VCFX_merger¶
Overview¶
VCFX_merger is a tool for merging multiple VCF files by variant position. It combines multiple VCF files while maintaining proper sorting by chromosome and position, and preserves the VCF header information from the first input file.
New in v1.1: The tool now supports streaming K-way merge for handling pre-sorted files with O(num_files) memory usage, enabling merging of 50GB+ files without loading them entirely into memory.
Usage¶
VCFX_merger --merge file1.vcf,file2.vcf,... [options] > merged.vcf
Options¶
| Option | Description |
|---|---|
-m, --merge |
Comma-separated list of VCF files to merge |
-s, --assume-sorted |
Assume input files are already sorted by (CHROM, POS). Enables streaming K-way merge with O(num_files) memory for large files. |
-n, --natural-chr |
Use natural chromosome ordering (chr1 < chr2 < chr10) instead of lexicographic ordering |
-h, --help |
Display help message and exit (handled by vcfx::handle_common_flags) |
-v, --version |
Show program version and exit (handled by vcfx::handle_common_flags) |
Description¶
VCFX_merger reads multiple VCF files and combines them into a single output file while:
- Preserving the VCF header information from the first input file
- Sorting all variants by chromosome and position
- Maintaining the original VCF format and field structure
- Handling multiple input files efficiently
The tool offers two merge strategies:
Default Mode (In-Memory)¶
- Loads all variants from all files into memory
- Sorts the combined variants
- Suitable for small to medium files
- Works with unsorted input files
Streaming Mode (--assume-sorted)¶
- Performs K-way merge using a min-heap priority queue
- Only keeps one line per input file in memory
- Memory usage: O(num_files) regardless of file sizes
- Requires pre-sorted input files for correct results
- Enables merging files larger than available RAM
Performance Improvements¶
Streaming K-way Merge¶
When using --assume-sorted, the tool implements an efficient streaming merge:
- One line per file: Only the current line from each input file is held in memory
- Min-heap comparison: Uses a priority queue to always output the smallest variant
- Linear I/O: Each line is read and written exactly once
- Constant memory: Memory usage is O(num_files), typically ~100KB for 10 files
Performance Characteristics¶
| Mode | Memory Usage | Requirements |
|---|---|---|
| Default | O(total_variants) | None - handles unsorted input |
--assume-sorted |
O(num_files) | Input files must be sorted |
When to Use Streaming Mode¶
- Input files are already sorted (e.g., output from bcftools, VCFX_sorter)

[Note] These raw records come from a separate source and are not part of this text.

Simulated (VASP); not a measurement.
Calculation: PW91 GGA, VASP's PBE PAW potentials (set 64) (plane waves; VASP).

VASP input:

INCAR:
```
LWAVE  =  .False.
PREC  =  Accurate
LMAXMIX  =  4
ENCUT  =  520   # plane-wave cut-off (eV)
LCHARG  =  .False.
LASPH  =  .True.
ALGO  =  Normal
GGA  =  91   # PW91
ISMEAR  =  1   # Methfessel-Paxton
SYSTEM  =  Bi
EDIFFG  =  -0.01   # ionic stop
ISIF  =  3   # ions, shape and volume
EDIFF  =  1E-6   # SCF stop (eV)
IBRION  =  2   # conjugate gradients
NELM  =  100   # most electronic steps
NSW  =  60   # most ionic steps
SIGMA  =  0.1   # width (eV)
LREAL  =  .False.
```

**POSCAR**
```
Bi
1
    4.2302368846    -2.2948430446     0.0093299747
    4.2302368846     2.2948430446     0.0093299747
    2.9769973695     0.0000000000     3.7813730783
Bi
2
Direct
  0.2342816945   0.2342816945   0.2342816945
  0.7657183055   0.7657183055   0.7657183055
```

- Working with very large files (>1GB each)
- Limited available memory
- Merging many files simultaneously
Input Requirements¶
- All input files must be in valid VCF format
- Files should have consistent header structures
- The first file's header information will be used in the output
- Files can contain any number of variants
- For streaming mode: All input files MUST be sorted by (CHROM, POS)
Output Format¶
The output is a standard VCF file with: - Header information from the first input file - All variants sorted by chromosome and position - Original VCF format preserved - Tab-delimited fields maintained
Examples¶
Basic Usage (Default Mode)¶
Merge two VCF files (unsorted input allowed):
VCFX_merger --merge sample1.vcf,sample2.vcf > merged.vcf
Multiple Files¶
Merge three or more VCF files:
VCFX_merger --merge file1.vcf,file2.vcf,file3.vcf > combined.vcf
Streaming Merge for Large Pre-Sorted Files¶
Merge large pre-sorted files with minimal memory usage:
VCFX_merger --merge sorted1.vcf,sorted2.vcf --assume-sorted > merged.vcf
Streaming Merge with Natural Chromosome Ordering¶
Merge pre-sorted files using natural chromosome order:
VCFX_merger --merge file1.vcf,file2.vcf --assume-sorted --natural-chr > merged.vcf
Pipeline with Sorting¶
Pre-sort files then merge for optimal performance:
# Sort individual files first
VCFX_sorter < sample1.vcf > sample1_sorted.vcf
VCFX_sorter < sample2.vcf > sample2_sorted.vcf
# Then merge with streaming mode
VCFX_merger --merge sample1_sorted.vcf,sample2_sorted.vcf --assume-sorted > merged.vcf
Merging Many Large Files¶
Efficiently merge 10+ large files:
VCFX_merger --merge chr1.vcf,chr2.vcf,chr3.vcf,chr4.vcf,chr5.vcf,\
chr6.vcf,chr7.vcf,chr8.vcf,chr9.vcf,chr10.vcf --assume-sorted > combined.vcf
Integration with Other Tools¶
Merge files and then validate the result:
VCFX_merger --merge sample1.vcf,sample2.vcf | VCFX_validator > final.vcf
Error Handling¶
The tool handles various error conditions:
- Missing input files: Reports an error if any specified input file cannot be opened
- Invalid VCF format: Preserves the original format but does not validate it
- Empty files: Handles empty input files gracefully
- Missing --merge argument: Displays help message
- Malformed lines: Lines with unparseable CHROM/POS are skipped with a warning
Performance Considerations¶
Default Mode¶
- Memory usage scales with the number of variants across all input files
- Processing time depends on the total number of variants and the number of input files
- Files are processed sequentially to collect variants
- Sorting is performed in memory after all variants are collected
Streaming Mode (--assume-sorted)¶
- Memory usage is constant: O(num_files)
- Processing time is O(n log k) where n is total variants and k is number of files
- Each file is streamed from disk without full loading
- Optimal for merging large pre-sorted files
Recommended Usage¶
| Scenario | Recommended Mode |
|---|---|
| Small files, unsorted | Default mode |
| Large files, pre-sorted | --assume-sorted |
| Limited memory | --assume-sorted (pre-sort if needed) |
| Many files (>10) | --assume-sorted |
Limitations¶
- Only supports standard VCF format files
- Does not perform VCF validation (use VCFX_validator for validation)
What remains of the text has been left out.